Britain’s former finance minister Philip Hammond said on Sunday he would vote against Prime Minister Boris Johnson’s bid on Monday to force an election, saying parliament should be focused on trying to secure a deal to leave the European Union.
“I shall be voting against him. This is not the time to be holding a general election, it is a time for cool heads and grown up government,” Hammond told Sky News, adding that parliament should instead be scrutinizing the Brexit deal.
“The government should stop making threats, stop throwing tantrums and get on with the grown up business of doing its business.”
Meanwhile, two British opposition parties want to hold elections even earlier than Johnson has proposed as they try to ensure the country doesn’t leave the European Union without an agreement.

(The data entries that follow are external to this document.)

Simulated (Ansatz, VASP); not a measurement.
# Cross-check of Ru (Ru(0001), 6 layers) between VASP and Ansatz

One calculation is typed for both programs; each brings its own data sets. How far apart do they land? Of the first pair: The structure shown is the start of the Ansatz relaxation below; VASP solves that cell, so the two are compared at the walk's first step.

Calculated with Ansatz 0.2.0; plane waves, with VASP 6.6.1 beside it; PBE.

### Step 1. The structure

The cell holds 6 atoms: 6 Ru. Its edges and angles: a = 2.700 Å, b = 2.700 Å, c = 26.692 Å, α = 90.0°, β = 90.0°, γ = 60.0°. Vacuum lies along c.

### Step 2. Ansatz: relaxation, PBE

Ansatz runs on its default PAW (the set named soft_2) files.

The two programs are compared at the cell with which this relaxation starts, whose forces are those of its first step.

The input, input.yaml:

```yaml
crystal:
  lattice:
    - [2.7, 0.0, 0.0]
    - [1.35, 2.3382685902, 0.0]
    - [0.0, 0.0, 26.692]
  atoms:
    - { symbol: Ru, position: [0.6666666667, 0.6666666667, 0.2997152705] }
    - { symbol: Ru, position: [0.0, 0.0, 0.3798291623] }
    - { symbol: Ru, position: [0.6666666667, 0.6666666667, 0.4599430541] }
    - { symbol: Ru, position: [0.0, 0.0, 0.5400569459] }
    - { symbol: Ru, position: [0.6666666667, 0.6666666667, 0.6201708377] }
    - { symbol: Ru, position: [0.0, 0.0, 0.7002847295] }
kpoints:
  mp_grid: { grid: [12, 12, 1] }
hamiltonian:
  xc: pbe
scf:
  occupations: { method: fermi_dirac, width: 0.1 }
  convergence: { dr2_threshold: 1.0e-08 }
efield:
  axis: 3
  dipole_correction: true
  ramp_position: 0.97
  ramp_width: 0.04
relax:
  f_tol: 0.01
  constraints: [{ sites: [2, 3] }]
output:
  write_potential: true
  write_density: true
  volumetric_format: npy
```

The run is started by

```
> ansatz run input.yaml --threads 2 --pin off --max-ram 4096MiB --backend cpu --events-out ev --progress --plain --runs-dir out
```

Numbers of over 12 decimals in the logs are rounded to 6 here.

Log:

The Scottish National Party and the Liberal Democrats say they will push for a Dec. 9 election, three days earlier than Johnson has proposed and years earlier than the next scheduled vote in 2022.
They also plan to ask EU leaders to extend the Brexit deadline to at least Jan. 31 to provide more time to debate Johnson’s withdrawal agreement.
Johnson says if lawmakers approve a Dec. 12 election he will attempt to push his Brexit deal through Parliament quickly. He is seeking to delay Britain’s Oct. 31 Brexit deadline by only a few weeks to keep pressure on legislators.